Open EHLO1 opened 4 years ago

EHLO1 commented 4 years ago

Describe the bug Might not be a bug! If it's not, we can make this a feature request?

I have the following configured in the .env: SESSION_LIFETIME=120 SESSION_COOKIE_NAME=bookstack_session SESSION_SECURE_COOKIE=true

Those settings work great, however, when a user's session expires, nothing happens. As an example, a user is writing a page, locks their computer and leaves for the day, then returns the next day to the same screen. They continue typing, but the moment they hit save or navigate anywhere else, THEN they get returned to the login page.

Steps To Reproduce Steps to reproduce the behavior:

  1. Configure the session settings in .env
  2. Login and wait for the session to expire.
  3. Notice that nothing has changed.
  4. Try to navigate anywhere and then get returned to the login page.

Expected behavior When a user's session expires, they should be returned to the login page.

Your Configuration (please complete the following information):

If this issue should be taken up with Linuxserver.io, I will post it there instead. Thanks for any assistance you can provide!
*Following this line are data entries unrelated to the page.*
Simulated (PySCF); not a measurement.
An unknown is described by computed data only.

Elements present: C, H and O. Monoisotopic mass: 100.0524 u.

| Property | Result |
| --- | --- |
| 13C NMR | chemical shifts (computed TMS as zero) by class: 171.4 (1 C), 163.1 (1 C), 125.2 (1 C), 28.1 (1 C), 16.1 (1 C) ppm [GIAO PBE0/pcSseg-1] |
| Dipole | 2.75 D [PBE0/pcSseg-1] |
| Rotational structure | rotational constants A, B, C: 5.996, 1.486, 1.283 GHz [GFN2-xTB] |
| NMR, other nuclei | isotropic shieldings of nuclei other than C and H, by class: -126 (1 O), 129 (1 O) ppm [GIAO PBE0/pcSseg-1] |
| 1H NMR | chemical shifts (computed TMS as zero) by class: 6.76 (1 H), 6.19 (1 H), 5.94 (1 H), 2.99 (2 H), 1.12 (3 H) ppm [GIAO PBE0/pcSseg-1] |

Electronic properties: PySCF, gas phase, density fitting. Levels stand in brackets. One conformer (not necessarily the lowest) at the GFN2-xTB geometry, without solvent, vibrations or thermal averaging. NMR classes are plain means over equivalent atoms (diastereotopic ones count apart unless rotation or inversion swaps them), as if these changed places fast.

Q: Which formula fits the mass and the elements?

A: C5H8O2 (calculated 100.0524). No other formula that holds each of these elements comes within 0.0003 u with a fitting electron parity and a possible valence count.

dopyrory3 commented 4 years ago

+1 I've deployed Bookstack in my organisation, really would be good to either notify users of session expiration or redirect to the login page. The current method of handling it by not handling it is frustrating for a lot of people in my experience using this project

EHLO1 commented 4 years ago

I did a bit of reading on Laravel. Doesn't look like it's quite as straight forward as I thought. Apparently there are complications with multiple tabs being open.

An alternative could be to use JS to check last user activity and then post some sort of pop-up message after a period of inactivity letting them know they need to login again, and that they should save (or copy) their data. Is something like this more plausible?